1 Do you realize?

Do you, do you realize what happens when you give power to the weak?

Do you feel what the weak feels when you give them pity?

Do you really think someone would care about the weak?

My eyes have seen such atrocities, that would make any person break.

My skin felt the malice of lust.

My ears heard cries of the helpless weak. My nose smell the stench of rotting and deceased.

My tounge tastes like alcohol and cigarettes.

I consider myself weak.

Why do I ask these questions if I already know the answers?

Does anyone feel weak even if they knew they were capable of atrocious actions.
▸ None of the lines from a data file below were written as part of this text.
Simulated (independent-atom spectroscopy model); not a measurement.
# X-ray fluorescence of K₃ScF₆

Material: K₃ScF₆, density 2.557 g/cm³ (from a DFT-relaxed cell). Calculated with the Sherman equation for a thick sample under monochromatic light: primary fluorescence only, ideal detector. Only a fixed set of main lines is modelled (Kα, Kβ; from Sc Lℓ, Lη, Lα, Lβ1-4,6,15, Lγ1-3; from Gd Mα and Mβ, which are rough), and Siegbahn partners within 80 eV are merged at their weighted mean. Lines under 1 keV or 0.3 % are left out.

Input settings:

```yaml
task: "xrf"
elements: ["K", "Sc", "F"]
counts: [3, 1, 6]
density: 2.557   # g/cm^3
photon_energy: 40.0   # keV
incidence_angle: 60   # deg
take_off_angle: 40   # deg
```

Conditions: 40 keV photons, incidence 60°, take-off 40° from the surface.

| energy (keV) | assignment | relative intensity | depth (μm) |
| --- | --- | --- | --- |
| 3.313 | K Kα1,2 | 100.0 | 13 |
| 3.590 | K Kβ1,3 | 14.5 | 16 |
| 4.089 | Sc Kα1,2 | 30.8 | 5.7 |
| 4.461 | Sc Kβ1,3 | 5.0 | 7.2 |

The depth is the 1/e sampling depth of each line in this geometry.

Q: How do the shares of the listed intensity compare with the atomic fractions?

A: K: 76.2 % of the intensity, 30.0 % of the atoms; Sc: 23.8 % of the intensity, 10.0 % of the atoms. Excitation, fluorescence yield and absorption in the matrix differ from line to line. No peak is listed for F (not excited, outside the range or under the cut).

I want to feel strong and confident, but, why is it so hard to be strong? ;to have integrity.

What does it really take?

I'm tired of asking for the weak, I want to be strong. Do I need to do something or what, what do I have to realize.

I'm very tired of being stuck with these fucking questions, they always repeat and repeat and repeat and repeat...

How do I stop this? This useless fucking brain that tells me to be sinful. I hate the fact that I like to be sinful, It makes me feel that I can be whatever I want but at the same time makes me guilty of what would I do.

Do you realize how weak you are?

The fact that someone could kill you just by punching your skull a dozen times. Or worse, like using you like a bitch then beating you up to a pulp. Or being raped everyday and letting you starve to death. Maybe even worse, like living in a abusive family and can't do shit about it, seeing your siblings getting abused that would fuck you up bigtime. HAHAHAHAHAHHAHAHAHAHAHAHAHA

Now let's think about other things like what can you do if you're weak as fuck and getting yourself in a dumpster of a life.

First I would say that you should try to get the fuck out of your miserable situation. Cause you're not gonna get strong in an environment that is rotting of fucking idiots and people who wants to see you below their feet.

Second find some people to trust, now this is fucking hard. Some people are naturally friendly but mostly people are just friendly because they think they can use you. Those people are the fucking worst avoid them at all cause. Try meeting people and you'll realize people are shit, but if you're lucky you'll find people who are just themselves, those are the kind of people you surround yourself with. Really I don't know how to teach you how to trust people. Just respect people who deserves respect.

That's about it I just want to write, and this is it.

If you read this sorry for the time you wasted.